But what do you do if you need to travel with gifts in tow — or if you anticipate having to bring gifts home? If you’re traveling by automobile bus, or train, you may have no trouble packing your luggage to the gills both ways. If you’re flying by plane, on the other hand, there are rules and strategies you should be aware of.

These simple tips could save you time, money, hassle or stress this holiday season.

Save money on checked luggage

First things first. Since airlines limit the amount of carry-on luggage you can bring on a plane, you would need to check a bag. Since checked luggage up to 50 pounds usually costs between $25 and $35 one-way, you should look for ways to get around it.

Fortunately, several co-branded airline credit cards offer this benefit as a cardholder perk. Consider the Citi® / AAdvantage® Platinum Select® World Elite™ Mastercard® for flights on American Airlines or the Gold Delta SkyMiles® Credit Card if you’re flying Delta Airlines, for example. Both cards offer a free checked bag when you fly on one of their domestic itineraries.

Also note that earning even the lowest tier status with most major airlines (American, Alaska, Delta, United, etc.) means you already have a free checked baggage benefit. While it’s too late to achieve status for the purpose of scoring free checked luggage this year, make sure you’re taking full advantage if you are already a status member.

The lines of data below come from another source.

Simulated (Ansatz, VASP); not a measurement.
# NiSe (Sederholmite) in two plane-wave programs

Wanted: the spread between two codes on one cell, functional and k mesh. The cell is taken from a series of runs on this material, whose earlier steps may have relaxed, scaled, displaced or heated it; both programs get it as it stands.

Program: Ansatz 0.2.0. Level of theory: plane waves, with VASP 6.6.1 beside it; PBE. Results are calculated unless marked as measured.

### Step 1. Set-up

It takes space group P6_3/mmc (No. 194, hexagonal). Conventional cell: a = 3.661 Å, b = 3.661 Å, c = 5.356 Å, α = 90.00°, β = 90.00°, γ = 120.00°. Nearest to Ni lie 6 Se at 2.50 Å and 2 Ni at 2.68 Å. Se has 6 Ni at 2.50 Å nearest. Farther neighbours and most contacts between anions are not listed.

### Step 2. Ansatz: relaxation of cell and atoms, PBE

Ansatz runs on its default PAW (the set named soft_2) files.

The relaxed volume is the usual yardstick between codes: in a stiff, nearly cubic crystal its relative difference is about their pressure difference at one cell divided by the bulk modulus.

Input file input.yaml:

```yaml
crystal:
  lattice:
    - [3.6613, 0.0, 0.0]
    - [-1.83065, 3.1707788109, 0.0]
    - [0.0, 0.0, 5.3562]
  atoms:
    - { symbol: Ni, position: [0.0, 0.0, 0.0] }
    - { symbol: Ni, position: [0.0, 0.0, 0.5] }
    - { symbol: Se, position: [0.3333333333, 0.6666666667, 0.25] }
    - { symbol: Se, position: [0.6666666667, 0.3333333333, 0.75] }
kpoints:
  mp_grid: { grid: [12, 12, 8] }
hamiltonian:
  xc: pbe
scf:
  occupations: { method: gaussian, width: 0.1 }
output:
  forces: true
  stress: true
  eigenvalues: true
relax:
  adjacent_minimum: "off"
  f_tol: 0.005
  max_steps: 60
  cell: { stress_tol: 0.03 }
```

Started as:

As a side note, you can also consider flying an airline that doesn’t charge for checked luggage if you haven’t booked your flights yet. Southwest Airlines is a popular option for families since two bags per person fly free.

Ship your gifts — or your luggage

You can also consider shipping your gifts — and even part of your luggage — ahead of time. This strategy can come with exorbitant costs if your gifts are heavy, but it may not cost more than checking a bag if your package is on the lighter side.

You can get an instant quote on the cost of shipping your luggage at The U.S. Postal Service also offers shipping rates and a quote tool for Priority Mail on its website. To give you an idea of what to expect, shipping a medium-size flat rate box will set you back $13.65 at the post office.

Purchase expandable luggage

Whether you need extra room on your way to your destination or on the way home, you can also purchase expandable luggage that can turn from carry-on size to a checked bag at the drop of a hat. While some expandable carry-ons can bloat to give you a few more inches of packing space, others will nearly double in size. This strategy could help you avoid paying for luggage for at least part of your trip.

Look into the Biaggi ZipSak Boost — a light, convertible suitcase that expands from a carry-on to offer another six inches of packing space for gifts for either leg of your journey.

Take advantage of carry-on limits

Also make sure you’re taking full advantage of carry-on limits if you want to avoid checking a bag. While the exact dimensions for the maximum size of a carry-on bag vary from airline to airline, most draw the line somewhere in the 9 inches by 22 inches by 14 inches range. Before you head to the airport with the intention of carrying on all your bags, check your airline website to find out exactly where their rules fall.

In addition to a traditional carry-on bag, airlines also let you carry on one personal item that fits underneath a seat. If you’re a woman who carries a purse, consider packing it within in a larger bag or a backpack so you can pack gifts in the additional space. If you don’t typically carry on a personal item, make sure you take advantage of this rule by packing an additional bag that is small enough to fit underneath the seat in front of you.

Remember that some gifts must travel in checked luggage

The Transportation Security Administration, or TSA, does set some limits on what can be packed in carry-on luggage — including a ban on liquids that are more than 3.4 ounces. If you’re gifting a bottle of scotch or a large bottle of perfume, those will need to go in a checked bag. However, you should also make sure you think about gifts that may include liquids you don’t consume. Many people gift snow globes over the holidays, for example, but they must contain less than 3.4 ounces of liquid to travel in your carry-on luggage.

In terms of the TSA’s other rules, they are vast. Examples of rules covering potential gifts include:

  • You cannot carry a baseball bat in a carry-on bag even if it’s a gift.
  • You can carry on a blender, but only if the blade has been removed and placed in a checked bag.
  • You cannot bring a dart set on the plane — even if it’s a new package that has never been opened.

Make sure to read through the TSA’s extensive list of items that must travel in checked luggage before you pack gifts in your bag.

If all your gifts can be carried on the plane and you have plenty of room, also take note that the TSA has the authority to unwrap gifts if they trigger an alarm or a search. For that reason, the TSA asks you not to wrap gifts with wrapping paper and tape. Instead, bring the wrapping paper and tape in your bags and wrap your gifts when you arrive at your destination.